Printed in Edenton right after North Carolina's Hillsborough Convention, which ratified the federal Constitution, this document contains the official proceedings of that important gathering. It is a day-by-day minutes-like account of the events of the Convention, as the body deliberated over each and every clause of the proposed document, noting which individual made what motion, who seconded it, and the out-come of the vote. In some instances, full transcripts of remarks made on the floor of the Convention are recorded in verbatim fashion, interspersed between such notations as "after some desultory conversation . . ." Found here are the classic arguments for and against a strong federal government, with the Anti-Federalists being led by Willie Jones and Samuel Spencer, and the Federalists by James Iredell and William R. Davie.

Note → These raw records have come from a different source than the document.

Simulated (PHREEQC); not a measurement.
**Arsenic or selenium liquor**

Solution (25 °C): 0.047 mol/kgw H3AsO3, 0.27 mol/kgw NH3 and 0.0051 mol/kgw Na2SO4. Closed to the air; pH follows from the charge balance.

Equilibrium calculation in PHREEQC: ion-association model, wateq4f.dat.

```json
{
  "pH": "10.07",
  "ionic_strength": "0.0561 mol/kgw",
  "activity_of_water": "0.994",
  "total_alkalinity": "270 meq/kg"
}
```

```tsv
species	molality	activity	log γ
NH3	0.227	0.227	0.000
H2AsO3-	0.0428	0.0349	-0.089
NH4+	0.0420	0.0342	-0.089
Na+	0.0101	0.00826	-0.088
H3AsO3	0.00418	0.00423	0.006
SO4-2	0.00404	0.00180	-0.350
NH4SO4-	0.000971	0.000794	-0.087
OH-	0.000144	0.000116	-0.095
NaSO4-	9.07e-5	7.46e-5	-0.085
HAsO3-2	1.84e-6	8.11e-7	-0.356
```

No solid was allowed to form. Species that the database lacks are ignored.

The Anti-Federalists feared a tyrannical central government made up of representatives not easily dislodged from their posts. This strong government, they insinuated, would levy heavy taxes and wield intrusive powers such as impeachment of all elected officials (not just those on the federal level). It would be a government that would slowly erode the power of the individual states. Most telling, the Anti-Federalists stated, was the use of the phrase "We the People" in the new document, as opposed to "We the States." Another, perhaps more fundamental, objection to the document by the Anti-federalists was based upon its lack of a written guarantee of basic freedoms. It had no Bill of Rights. The Federalists, on the other hand, bemoaned the disorder and weakness of the present ineffectual federal government, which could hardly pay its bills, lacked a ready mechanism to raise the funds necessary to pay those bills, and which did not have the power to coordinate, much less direct, the activities of the constituent states, a problem that was especially worrisome in matters of national defense. Of special note in these proceedings is the speech of William R. Davie, beginning on page 36, which points out the failure of the Articles of Confederation, the United States' earlier attempt at a form of federal government; the speech of James Iredell, which explains the reasoning behind the length of a Senator's term and also gives a bit of philosophy behind why two houses in the legislature are necessary (beginning on page 59), and Judge Samuel Spencer's primary argument against the Constitution, which notes that the "most certain criterion of happiness" of a people is to be taxed by their most immediate representatives—not politicians at a nation's remove (p. 102).

The more numerous Anti-Federalists members of North Carolina's Constitutional Convention in Hillsborough easily defeated ratification 184-84, and North Carolina, along with Rhode Island remained separate from the new federal government for more than a year. North Carolina finally became the last state to join the original Union when a Bill of Rights was added to the Constitution.